It is evident that the deeper the CMD, the higher the chance to properly derive the old star formation activity. Compared to the V = 23 case, where the SFR recovery is accurate and precise at any age, the quality already drops when the completeness limit is at V = 22: the larger error bars at old epochs reflect the fact that the only signature of the oldest activity comes from evolved stars, less frequent and much more packed in the CMD than the corresponding MS stars. Rising the limiting magnitude at V = 21 further worsens the result, and the recovered SFH is a factor of 2 uncertain for ages older than 1-2 Gyr.
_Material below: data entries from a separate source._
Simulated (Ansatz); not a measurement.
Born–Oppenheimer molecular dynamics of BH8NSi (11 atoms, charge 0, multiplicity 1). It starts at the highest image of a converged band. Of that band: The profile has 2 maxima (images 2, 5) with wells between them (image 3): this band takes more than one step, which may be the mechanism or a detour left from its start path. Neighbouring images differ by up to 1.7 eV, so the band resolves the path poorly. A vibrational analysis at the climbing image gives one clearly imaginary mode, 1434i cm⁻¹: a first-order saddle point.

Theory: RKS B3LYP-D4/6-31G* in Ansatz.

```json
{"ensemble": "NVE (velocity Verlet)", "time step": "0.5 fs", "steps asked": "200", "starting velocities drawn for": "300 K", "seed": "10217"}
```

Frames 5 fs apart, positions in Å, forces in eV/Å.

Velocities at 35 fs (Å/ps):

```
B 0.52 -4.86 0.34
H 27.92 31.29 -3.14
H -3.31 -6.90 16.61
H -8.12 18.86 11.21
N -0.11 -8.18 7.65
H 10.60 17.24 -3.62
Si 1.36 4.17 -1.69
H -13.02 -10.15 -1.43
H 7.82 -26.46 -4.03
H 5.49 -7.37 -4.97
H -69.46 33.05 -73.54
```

These results are actually optimistic: we have analyzed different levels of completeness with the same photometric errors (HST/ACS), but this is an utopic situation. More distant galaxies have a less favorable completeness limit, and also the photometric error is larger. In these cases, an additional blurring occurs.

3.8. IMF

A large body of evidence seems to indicate that: 1) the stellar IMF has a rather universal slope, 2) above 1 Modot the IMF is well approximated by a power law with Salpeter-like exponent [58], 3) below 1 Modot the IMF flattens.

According to [28], the average IMF (as derived from local Milky Way star-counts and OB associations) is a three-part power law, with exponent alpha = 2.7 ± 0.7 for m > 1 Modot, alpha = 2.3 ± 0.3 for 0.5 Modot < m < 1 Modot, alpha = 1.3 ± 0.5 for 0.08 Modot < m < 0.5 Modot. Other authors, in the past, have proposed different (although somewhat similar) slopes for the IMF of various stellar mass ranges (e.g. [59, 60, 29]). Given these uncertainties, it is necessary to evaluate how this impacts the possibility to infer the SFH. In fact, we have the degeneracy condition that false combinations of IMF and SFH can match as well the present day mass function (the current distribution of stellar masses) of MS stars. To quantify it, three fake populations were generated with different IMF exponents (alpha = 2, 2.35 and 2.7), but the SFH searched using always 2.35. The results are shown in Figure 8.

Figure 8a Figure 8b

Figure 8. Effect of different IMFs. SFH recovered assuming Salpeter's IMF exponent (2.35) for synthetic stellar populations actually generated adopting different IMF (labeled in each panel) and a constant SFR.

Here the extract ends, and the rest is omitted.